GNOME Bugzilla – Bug 415360
enable creating stop-motion animations/slideshows using multi-image sources
Last modified: 2015-10-20 12:55:51 UTC
Read on the forum: Hi, [quote=LichiMan]Hi, I would like to suggest a feature request. It would be nice if you could import image sequence instead of images separately like it does now. I suppose you have this in your todo list, but if not, it would be nice so anyone could make videos from his renders from 3d applications or whatever. Thanks for make this application real. Miguel.[/quote] After thinking a bit more about this, it should be possible to create a multi-image python element in pitivi to handle this. Some element that could be inserted in a pipeline (and therefore used in the timeline), would list the files to be used, what framerate to output , ...

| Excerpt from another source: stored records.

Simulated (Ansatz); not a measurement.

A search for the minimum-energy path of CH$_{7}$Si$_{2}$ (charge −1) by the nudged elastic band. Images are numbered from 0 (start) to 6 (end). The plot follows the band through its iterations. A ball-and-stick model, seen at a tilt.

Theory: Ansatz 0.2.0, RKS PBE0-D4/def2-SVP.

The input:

*** Bug 588246 has been marked as a duplicate of this bug. ***
Created attachment 153887 [details] [review] Set a default framerate for clips created from image files
Created attachment 153888 [details] [review] Fix a bug in mainwindow.py when calculating zoom ratio 02-pitivi-duration.patch fixes:
+ Trace 220589
ideal_zoom_ratio = ruler_width / float(timeline_duration / gst.SECOND)
When timeline_duration gets to be smaller than gst.SECOND, the denominator becomes 0 because that division is done with integers. The patch simply casts timeline_duration to a float so we get float division from the get-go. I think this affects normal users too, because integer division makes the timeline zooming very 'chunky'.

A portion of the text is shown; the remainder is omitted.